Overheating Issue....
This was taken from Haydens web site.
"Non-thermal clutches operate based on the shaft speed of the water pump. At low and idling speeds, the clutch allows the fan blades to turn at almost a 1:1 ratio. At high speeds, the silicone fluid contained in the clutch loses its ability to transfer the energy from the shaft to the fan clutch body (and therefore the fan), and the fan is then allowed to almost free-wheel, removing its load from the engine"
Last edited by SS409; May 17, 2015 at 05:07 PM.
The C1 clutch Z-bar single-shear point bushing is one example; the horribly sloppy fit of the C1 radiator shrouds are another. Inches of gap at some points; filling those areas with closed cell pipe insulation does wonders for cooling (along with the rubber seal kits for the radiator)...
Model and Year: 1965 Corvette
Source: Chevrolet Engineering Service Letter
Bulletin No: TNP #66-1
Section: Section XII - Electrical and Instruments
Date: 11-16-65
Several field reports have been received describing owner complaints of excessive temperature gauge readings.
Investigation has revealed some faulty gauges, however, it appears that the complaints may be largely psychological in nature. This may be because at normal operating temperatures the needle is positioned vertically or to the right of center and under extreme conditions the needle may be positioned physically close to the "Hot" mark although coolant temperature is within safe limits.

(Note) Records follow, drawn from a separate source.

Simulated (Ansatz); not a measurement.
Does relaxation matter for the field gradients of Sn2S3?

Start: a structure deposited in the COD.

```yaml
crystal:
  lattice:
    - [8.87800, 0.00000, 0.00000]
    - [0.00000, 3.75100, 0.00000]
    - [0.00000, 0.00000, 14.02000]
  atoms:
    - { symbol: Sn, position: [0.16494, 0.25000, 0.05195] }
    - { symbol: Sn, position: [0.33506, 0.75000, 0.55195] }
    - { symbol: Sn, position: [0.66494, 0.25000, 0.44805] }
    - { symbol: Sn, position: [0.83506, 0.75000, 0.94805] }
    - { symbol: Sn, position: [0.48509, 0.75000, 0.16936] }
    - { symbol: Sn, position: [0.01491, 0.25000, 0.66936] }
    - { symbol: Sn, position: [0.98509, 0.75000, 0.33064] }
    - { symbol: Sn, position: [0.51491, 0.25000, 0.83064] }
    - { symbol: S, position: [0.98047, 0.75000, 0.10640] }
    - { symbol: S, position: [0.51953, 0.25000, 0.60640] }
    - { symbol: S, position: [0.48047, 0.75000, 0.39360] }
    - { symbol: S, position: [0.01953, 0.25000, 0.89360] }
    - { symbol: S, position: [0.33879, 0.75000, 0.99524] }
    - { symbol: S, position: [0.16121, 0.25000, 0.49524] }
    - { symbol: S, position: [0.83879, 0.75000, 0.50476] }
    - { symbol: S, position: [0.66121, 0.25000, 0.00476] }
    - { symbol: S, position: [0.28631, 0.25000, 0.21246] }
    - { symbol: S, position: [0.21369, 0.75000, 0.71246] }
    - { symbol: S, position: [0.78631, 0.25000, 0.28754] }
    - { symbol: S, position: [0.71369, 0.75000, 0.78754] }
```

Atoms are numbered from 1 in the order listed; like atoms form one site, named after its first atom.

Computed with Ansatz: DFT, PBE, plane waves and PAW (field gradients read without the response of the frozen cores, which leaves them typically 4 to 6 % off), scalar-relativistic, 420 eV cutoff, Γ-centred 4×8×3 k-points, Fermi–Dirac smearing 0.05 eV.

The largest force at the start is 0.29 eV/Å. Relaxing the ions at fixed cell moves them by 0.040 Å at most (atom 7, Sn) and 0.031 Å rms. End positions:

In production for 1966, the temperature gauge has been recalibrated so that at any given temperature the needle will be positioned further to the left, hence farther from the "Hot" mark. Under normal operating conditions the needle will be positioned to the left of center and extreme conditions will give a needle position at the center or right center of the gauge.
The gauge when available, may be used in the field as a replacement for the present gauge to alleviate owner complaints of high or erroneous gauge readings. Under no condition should any type of resistor be used to recalibrate either the new or present gauge.
The gauge cannot be used as a replacement on 1963 and 1964 Corvettes because of a styling change to the gauge face.
Further GM information from 1965 discusses optimal cooling temps and the range of temps the system was designed to handle:
Model and Year: 1965 Corvette - 350 H.P Engine equipped with Factory A/C
Date: T.N. #7 - June 30, 1965
The following is an inquiry from Mr. Nick Pelster, Area Service Manager of the El Paso Zone, and my reply to his queries:
"I would like any available information on the approximate engine oil pressure and water temperature a '65 – 350 HP – air conditioned Corvette will run at at a given R.P.M.
I have an owner who has a Corvette who feels his unit should not run over 190° temperature with the air conditioning running. I have made every attempt to explain to this man that there is nothing wrong with his vehicle with no avail.
I have been told "Harrison" has a chart on the approximate satisfactory temperatures an engine should operate at."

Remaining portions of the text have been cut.